BAND DAY HISTORY

In 1926, the first music contest was held at the Indiana State Fair.  There was no marching involved.  Although Whiteland High School was selected as the initial champion, they were subsequently disqualified when it was discovered they used other Johnson County students.  Ligonier High School was then handed the title.  The idea of an high school band contest faded, but in 1939 high school bands were brought back for a parade.  This continued through 1941, when World War II forced cancellation of the fair. 

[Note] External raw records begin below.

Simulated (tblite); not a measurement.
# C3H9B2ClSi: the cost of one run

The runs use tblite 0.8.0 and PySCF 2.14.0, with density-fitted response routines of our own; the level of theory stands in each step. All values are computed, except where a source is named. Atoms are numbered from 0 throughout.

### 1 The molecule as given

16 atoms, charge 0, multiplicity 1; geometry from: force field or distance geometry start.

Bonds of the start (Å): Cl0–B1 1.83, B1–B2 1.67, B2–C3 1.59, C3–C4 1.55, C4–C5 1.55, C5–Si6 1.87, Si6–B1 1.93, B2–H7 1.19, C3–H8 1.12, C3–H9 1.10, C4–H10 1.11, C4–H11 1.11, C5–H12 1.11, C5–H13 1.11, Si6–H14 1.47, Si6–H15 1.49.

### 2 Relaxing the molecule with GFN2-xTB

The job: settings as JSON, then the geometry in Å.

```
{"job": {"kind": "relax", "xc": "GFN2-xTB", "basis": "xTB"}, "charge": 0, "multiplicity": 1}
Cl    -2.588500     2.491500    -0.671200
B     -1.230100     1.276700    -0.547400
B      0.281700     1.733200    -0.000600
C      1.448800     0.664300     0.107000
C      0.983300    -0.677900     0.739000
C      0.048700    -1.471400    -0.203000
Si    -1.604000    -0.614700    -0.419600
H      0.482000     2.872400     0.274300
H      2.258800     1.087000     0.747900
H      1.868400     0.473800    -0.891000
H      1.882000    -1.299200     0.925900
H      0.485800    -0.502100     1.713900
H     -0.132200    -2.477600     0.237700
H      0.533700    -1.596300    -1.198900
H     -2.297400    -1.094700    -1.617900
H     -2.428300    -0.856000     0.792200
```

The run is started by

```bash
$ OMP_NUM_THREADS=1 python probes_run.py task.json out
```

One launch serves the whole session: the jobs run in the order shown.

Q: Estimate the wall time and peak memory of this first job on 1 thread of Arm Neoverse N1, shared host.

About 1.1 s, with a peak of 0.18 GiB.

In 1946, the Indiana State Fair resumed and  Band Day began in 1947 with less than 25 bands competing in one of three classes.  The Class A champion Grant County Combined Band consisted of students from seven different schools - Van Buren, Jefferson Township, Gas City, Jonesboro, Swayzee, Sweetser, and Fairmount.  In 1948, the contest switched to the open class format, which still exists today.  In 1952, to celebrate the State Fair's centennial, the contest moved to North Meridian Street in downtown Indianapolis.  The contest was held again near the World War Memorial building in 1953 before permanently returning to the dirt track in front of the grandstand at the Indiana State Fairgrounds.  

Alumni of bands that competed through the 1970s will remember entering the backside of the ovalgrandstand_pic.gif (29008 bytes) track and parading around the track to the starting line in front of the grandstand.  This required standing for long periods of time in the sun and high temperatures.  By the 1980s, modifications were made so no more than five bands were standing on the track at a given time.

The number of competing bands rapidly increased from 39 bands in 1951 to 83 bands in 1955.  The largest number of competing bands was 94 in 1962.  Of course, back then, the shows were much shorter; generally, 3 minutes long.  In the beginning, it was literally a parade competition with the bands playing and marching past the grandstand without stopping.  Some bands just marched past the grandstand to a drum beat.  Backwards movement was not allowed in the early days.  Odon-Madison Township was the first band to do anything other than straight marching by doing a right flanking movement and then a left flanking movement to straighten up.  More movement was added in the 1950s, such as Noblesville marching backwards in their championship show of 1952.  Eventually, the show format progressed to playing off the starting line and downfield, performing in concert formation, and then playing as the band marched across the finish line.  Most of the visual action came from the majorettes (using batons, pom poms,  and flags).  In the 1970s, rifle twirling became popular.  Dance and saber work became more commonplace in the 1990s.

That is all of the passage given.